Upcoming West Coast events

Late next week, I will be at Stanford Law School to participate in a couple of events.

First, on Thursday, May 17, at 4 pm, I’ll be giving a talk entitled “Gilded Age Literature and Inequality.” This relates to my literature book project – now in two parts, with Book 1 to be entitled Dangerous Grandiosity: Literary Perspectives on High-End Inequality Through the First Gilded Age.

I’ll be speaking for up to 40 minutes, and have more or less written up a talk that I may post afterwards on SSRN and/or here. In addition to discussing the project in general, it focuses in particular on my chapter discussing E.M. Forster’s Howards End. Elizabeth Anker of Cornell (both the law school and the English Department) will be the respondent, and then there will be Q and A.

There doesn’t seem to be a link posted yet for this event, but I will provide it here once available.

Then, on May 18-19, there will be a Law and Humanities Conference at Stanford, hosted by Bernadette Meyler of Stanford (who also kindly arranged my literature book event) and Simon Stern of Toronto.

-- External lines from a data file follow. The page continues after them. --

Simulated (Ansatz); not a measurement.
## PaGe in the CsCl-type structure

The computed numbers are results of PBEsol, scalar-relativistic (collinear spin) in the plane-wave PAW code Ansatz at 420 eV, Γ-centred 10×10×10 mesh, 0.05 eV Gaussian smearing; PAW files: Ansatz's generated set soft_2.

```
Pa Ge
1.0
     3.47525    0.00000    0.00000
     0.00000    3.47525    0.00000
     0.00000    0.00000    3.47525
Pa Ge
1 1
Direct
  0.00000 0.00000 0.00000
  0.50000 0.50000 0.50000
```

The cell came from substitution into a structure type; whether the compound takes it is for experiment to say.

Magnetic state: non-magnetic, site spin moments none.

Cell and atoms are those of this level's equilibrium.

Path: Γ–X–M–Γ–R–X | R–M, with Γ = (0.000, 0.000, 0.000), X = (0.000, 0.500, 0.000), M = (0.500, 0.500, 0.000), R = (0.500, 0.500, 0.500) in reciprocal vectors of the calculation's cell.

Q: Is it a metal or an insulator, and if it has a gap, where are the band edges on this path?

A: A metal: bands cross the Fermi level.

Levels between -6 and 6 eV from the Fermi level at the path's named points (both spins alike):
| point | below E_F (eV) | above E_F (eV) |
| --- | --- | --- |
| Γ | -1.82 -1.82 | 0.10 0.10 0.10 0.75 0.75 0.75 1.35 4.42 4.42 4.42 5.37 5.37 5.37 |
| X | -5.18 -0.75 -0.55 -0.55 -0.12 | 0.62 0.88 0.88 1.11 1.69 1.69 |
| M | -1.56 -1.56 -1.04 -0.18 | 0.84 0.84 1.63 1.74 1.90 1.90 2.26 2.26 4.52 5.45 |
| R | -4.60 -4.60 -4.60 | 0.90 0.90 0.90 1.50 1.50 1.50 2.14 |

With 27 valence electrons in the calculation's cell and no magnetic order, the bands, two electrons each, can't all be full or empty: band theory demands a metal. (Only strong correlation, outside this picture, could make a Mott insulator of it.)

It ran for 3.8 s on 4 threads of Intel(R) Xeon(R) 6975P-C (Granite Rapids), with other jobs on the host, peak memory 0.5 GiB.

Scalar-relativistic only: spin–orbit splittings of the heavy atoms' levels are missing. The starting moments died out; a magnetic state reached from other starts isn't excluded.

As per the conference program, I’ll be participating, including as the respondent at a May 19 panel entitled “Areas of Substantive Law” that will feature papers by Daniel Williams of Harvard, Andrew Gilden of Williamette, and Sherally Munshi of Georgetown.

I’m looking forward to these events, which I anticipate will be welcomedly (to coin a new word) horizon-expanding.